Planning for People who Hate to Plan

Here it is late March, and lots of folks haven’t yet gotten around to doing their personal planning for 2014 – despite all good intentions. The start of a new year is our trigger to consider new goals, and to take into consideration the wealth of advice out there for how to keep them. If you haven’t yet come up with your own goals by this time, it may seem like you might as well wait until next year and try again. But don’t get sidetracked by the early year hype – right now is always a good time to plan. And for those out there who hate to plan, it can even be (dare I say) fun if you play by your own rules.

We know that what gets imagined, written down, and described is more likely to get done. A person can say I want to grow my business, but if they can think through the types of activities they want to do, the amount of revenue they need to bring in, and their ultimate clients then they are more likely to succeed. It’s a virtuous cycle because planning focusses your attention.

Many times we don’t want to plan because it’s hard work to come up with the answers to such big questions. It’s hard to take time from our routines to figure out what kind of work we really want to do or what will make us happy.

Any planning is better than no planning at all. You can plan for a period of two months or two years. You can write it in a formal document or scratch it out on a napkin. Do it your way; just do something. Use what you know about yourself, and you can find a way to plan that works for you.  Here are some suggestions that might inspire you to get started.

Use a guide/coach
This isn’t necessarily a person, although you’re sure to find plenty of advisors out there.
But even simpler is to find a tool or system that asks the big questions for you. There’s planning ideas and software available via the internet.

Go someplace that makes you happy. Location matters.
Find a place you like to go, and head there to do your planning.  This could be a hotel, the coast, a coffee shop or your patio. Feeling happy and at ease might be just what you need to give you that extra push to make the time. Plus, positive, relaxed surroundings help us think more expansively.

It’s almost impossible to do any thinking work at your desk, so if that’s where you’re parked to plan it’s going to be heavy lifting. Treat planning as a gift to yourself, and use your environment to your benefit.

Create an environment where you can focus.
Experts say that concretely planning how to achieve a goal, rather than vaguely considering it, works because it helps us to focus.  How important is focus when it comes to accomplishing what you want?  According to psychologist and bestselling author Dan Goleman, it’s vital. “While the link between attention and excellence remains hidden most of the time,” he writes, “it ripples through almost everything we seek to accomplish.”

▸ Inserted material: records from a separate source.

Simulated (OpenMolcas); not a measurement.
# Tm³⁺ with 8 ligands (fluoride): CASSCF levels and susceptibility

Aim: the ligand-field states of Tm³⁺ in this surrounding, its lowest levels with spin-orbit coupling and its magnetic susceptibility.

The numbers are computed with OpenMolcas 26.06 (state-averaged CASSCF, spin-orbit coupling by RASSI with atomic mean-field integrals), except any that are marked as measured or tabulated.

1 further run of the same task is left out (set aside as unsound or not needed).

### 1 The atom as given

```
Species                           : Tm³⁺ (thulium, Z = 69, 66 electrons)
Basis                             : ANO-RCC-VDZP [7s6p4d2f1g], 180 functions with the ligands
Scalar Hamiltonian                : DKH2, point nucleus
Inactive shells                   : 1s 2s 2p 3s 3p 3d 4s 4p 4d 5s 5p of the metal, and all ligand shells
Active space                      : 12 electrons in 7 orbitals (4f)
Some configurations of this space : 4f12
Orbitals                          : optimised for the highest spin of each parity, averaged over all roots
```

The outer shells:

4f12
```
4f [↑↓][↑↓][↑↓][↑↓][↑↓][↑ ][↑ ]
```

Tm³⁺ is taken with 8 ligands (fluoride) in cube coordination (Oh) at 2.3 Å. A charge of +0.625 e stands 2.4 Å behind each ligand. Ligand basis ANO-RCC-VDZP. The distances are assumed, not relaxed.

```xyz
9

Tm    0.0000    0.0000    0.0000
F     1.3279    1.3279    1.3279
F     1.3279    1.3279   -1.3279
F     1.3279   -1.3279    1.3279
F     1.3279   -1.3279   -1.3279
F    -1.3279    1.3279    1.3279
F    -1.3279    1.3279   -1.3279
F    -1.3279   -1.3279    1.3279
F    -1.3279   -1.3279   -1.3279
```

Goleman’s latest book, Focus: The Hidden Driver of Excellence, says it all.  By setting aside time to plan how we’re going to achieve our goals, we can visualize and strategize, which will make them that much more tangible and attainable.

Be specific.
It’s easy to plan squishy goals like “I’m going to get in shape this year,” but by not being specific, we’re planning for failure. Nutritional author Dr. Josh Axe shows the difference in a compelling example here.

Whether it’s about weight or exercise or a major business venture – any goal written down in specific terms is more likely to be achieved. However, you don’t have to go over the top on details. As Peter Bregman discusses in Harvard Business Review, setting areas of focus rather than time-bound goals can be an effective strategy.

Give yourself an A to start.
Benjamin Zander, renowned conductor of the Boston Philharmonic, talks about the importance of starting by giving everyone an A. What he means is that we will be our most creative and risk-taking if we stop worrying about being successful, and focus on our contribution. If we already assume we’re great, what’s possible then?

In planning, assume you’re doing it perfectly. Your goals are just right for you. Whenever, and however, it’s still the right way to go. By taking the pressure off goal setting as a big ticket, must-do, January 1 endeavour, we allow ourselves to benefit from it all year long.